Calculating LNB Output Frequency (Project Part II)

[equant]

I'm trying to figure out how to know what the LNBF output frequency is for a given transponder, and in particular what's realistically the maximum frequency I should expect.

Using the maximum FTA downlink frequencies I could find:

Max CBand Transponder: 4192 MHz
Max KuBand Transponder: 12180 MHz

... Here are the calculations I'm doing. Anyone know if these are correct?

(C LNB L.O.) - (Transponder) = 5150 - 4192 = 950 MHz
(Transponder) - (Ku LNB L.O.) = 12180 - 10750 = 1430 MHz

... so, that means that the highest LNB output for C band comes from the lowest transponder frequency, and the highest LNB output for Ku band comes from the highest transponder frequency. Right?

Min C Band FTA Transponder: 3706MHz

5150 - 3706 = 1444MHz

The reason I'm asking is because I've been reading conflicting things, and more importantly that the lnb output range is 950 - 2050, and I'd like to know what the realistic output range is. It might not make much of a difference, but if I'm going to play with the LNB output, it's nice to know my max frequency is 1.5GHz and not 2.0GHz.

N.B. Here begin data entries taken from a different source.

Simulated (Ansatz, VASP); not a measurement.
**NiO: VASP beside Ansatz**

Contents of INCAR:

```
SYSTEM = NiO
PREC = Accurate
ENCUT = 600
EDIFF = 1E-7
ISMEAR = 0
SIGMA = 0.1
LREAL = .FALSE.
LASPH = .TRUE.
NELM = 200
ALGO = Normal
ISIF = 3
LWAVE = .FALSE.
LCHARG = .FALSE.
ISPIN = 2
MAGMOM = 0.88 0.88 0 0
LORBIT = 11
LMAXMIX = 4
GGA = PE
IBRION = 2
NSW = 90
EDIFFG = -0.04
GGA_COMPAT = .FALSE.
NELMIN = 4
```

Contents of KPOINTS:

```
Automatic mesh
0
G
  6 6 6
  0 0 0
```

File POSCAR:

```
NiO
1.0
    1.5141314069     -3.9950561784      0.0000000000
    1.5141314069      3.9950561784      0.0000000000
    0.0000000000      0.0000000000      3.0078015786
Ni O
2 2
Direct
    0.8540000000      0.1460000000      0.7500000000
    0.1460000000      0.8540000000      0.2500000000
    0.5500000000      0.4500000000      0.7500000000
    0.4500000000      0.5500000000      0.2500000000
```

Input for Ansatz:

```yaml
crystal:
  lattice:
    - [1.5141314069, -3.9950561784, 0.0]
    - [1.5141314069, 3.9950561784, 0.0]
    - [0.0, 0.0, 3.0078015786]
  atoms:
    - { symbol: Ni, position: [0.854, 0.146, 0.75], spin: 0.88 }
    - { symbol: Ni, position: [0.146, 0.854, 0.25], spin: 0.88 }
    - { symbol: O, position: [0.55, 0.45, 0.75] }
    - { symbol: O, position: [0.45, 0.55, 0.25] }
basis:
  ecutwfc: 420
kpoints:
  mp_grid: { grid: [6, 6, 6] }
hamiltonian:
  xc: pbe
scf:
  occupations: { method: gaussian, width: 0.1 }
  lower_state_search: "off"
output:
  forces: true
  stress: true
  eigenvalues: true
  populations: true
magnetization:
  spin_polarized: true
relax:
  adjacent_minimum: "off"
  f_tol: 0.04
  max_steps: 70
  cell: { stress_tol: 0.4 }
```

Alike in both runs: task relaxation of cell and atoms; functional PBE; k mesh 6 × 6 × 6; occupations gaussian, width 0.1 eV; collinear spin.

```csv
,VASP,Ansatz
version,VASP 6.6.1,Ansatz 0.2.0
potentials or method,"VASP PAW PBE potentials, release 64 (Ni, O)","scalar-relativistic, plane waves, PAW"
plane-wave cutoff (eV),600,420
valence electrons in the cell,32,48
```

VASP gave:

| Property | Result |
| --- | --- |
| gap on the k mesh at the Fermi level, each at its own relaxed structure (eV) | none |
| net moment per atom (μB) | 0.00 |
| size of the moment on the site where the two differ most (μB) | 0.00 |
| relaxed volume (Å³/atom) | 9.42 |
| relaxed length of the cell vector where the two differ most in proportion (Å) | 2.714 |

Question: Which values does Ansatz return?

Any reason I should be worrying about 2.0GHz? Looks like 1.5GHz will be enough.

Whew. Thanks for any help from you folks that have spent too much time with this hobby.

 

[Anole]

This is from memory, but . . .

As I recall, the traditional LNB output range is 950 - 1450mhz
All "traditional" (read: old) documentation will quote those figures (If I remembered correctly).

Bandstacked LNBs give 950 - 2150 by outputting both vertical and horizontal signals simultaneously, but at different frequency ranges.
I think 1650 - 2150 is the other polarity.

Hopefully, with this info, whatever documents you are looking at will be more clear, even if I made a minor error on my numbers.

 

[Tron]

I agree with Anole, the higher frequency range is to account for bandstacked LNBs. This is also why high quality cable is needed when dealing with bandstacked systems.

 

[B.J.]

The two freq relationships are:
C-band
LO-Freq - Downlink Freq = IF Freq
KU-Band
LO-Freq + Downlink Freq = IF Freq

The LO freq for C-band is almost always 5150, but the LO freq for Ku can be 9750, 10600, 10750, or 11250, depending on which band and/or lnb type you're using.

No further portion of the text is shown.